By SCOTT MERZBACH
For the Athol Daily News
ATHOL — A new publisher will oversee operations at the Athol Daily News and its sister papers in Massachusetts, the Daily Hampshire Gazette and Valley Advocate in Northampton, and The Recorder in Greenfield. Aaron Julien, president and CEO of Newspapers of New England Inc., the Athol Daily News’ parent company, on Monday announced that he would take over as publisher effective immediately, replacing Michael Rifanburg, who was reassigned to a vice president position within NNE.
Rifanburg was publisher for NNE’s Pioneer Valley newspapers: The Greenfield Recorder, the Daily Hampshire Gazette in Northampton, the Valley Advocate and the Athol Daily News. Julien will now assume direct supervision of those papers.
The action comes one week after employees at the Gazette and Advocate petitioned to form a union.
Of the change in leadership, Julien said, “I’m trying to create a sustainable business … I want to communicate better our goals, our hopes and why we believe in local journalism and newspapers — and that we’ve done everything we can to keep them local and independent.”
Rifanburg, publisher since March 2016, is being named vice president of the company’s third-party services group, where he will be in charge of commercial printing, digital services and other aspects of the company that generate revenue to support the newsroom budgets as a decline in print advertising revenue continues. He could not immediately be reached for comment Monday.
Julien, 56, of Amherst was publisher of the Gazette from 2006 to 2008.
During a series of visits to the three papers Monday, he said he intended to give them his full attention.
Last week, Gazette employees announced a campaign to form a union, citing a desire for a greater say in company decisions. Julien said he is not yet prepared to address the petition, filed Nov. 12, but that it is the “elephant in the room.”
“The petition made clear everyone needs a better understanding of what we’re doing, the challenges we face and how we meet our goals,” Julien said. “It would be disingenuous to not acknowledge the timing of this change and its relationship to the filing of the petition.”
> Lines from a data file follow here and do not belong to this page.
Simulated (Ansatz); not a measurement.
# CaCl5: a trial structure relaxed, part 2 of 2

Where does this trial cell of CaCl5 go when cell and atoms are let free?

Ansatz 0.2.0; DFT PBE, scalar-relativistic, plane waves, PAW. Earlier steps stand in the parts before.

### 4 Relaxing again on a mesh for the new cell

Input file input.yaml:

“This change is, in part, recognition I need to be involved now — and here,” Julien told the Gazette staff. “It’s clear I need to be involved in all these issues; that’s something I’m hearing loud and clear, and I feel this is the best way to do it.”
The unionizing effort in Northampton does not extend to the Recorder, although a group of Recorder employees did write Julien a letter outlining concerns they had, some of which he discussed during a staff meeting Monday in Greenfield.
NNE is a family-owned, independent newspaper group that also owns papers in Peterborough, Concord and Lebanon, New Hampshire.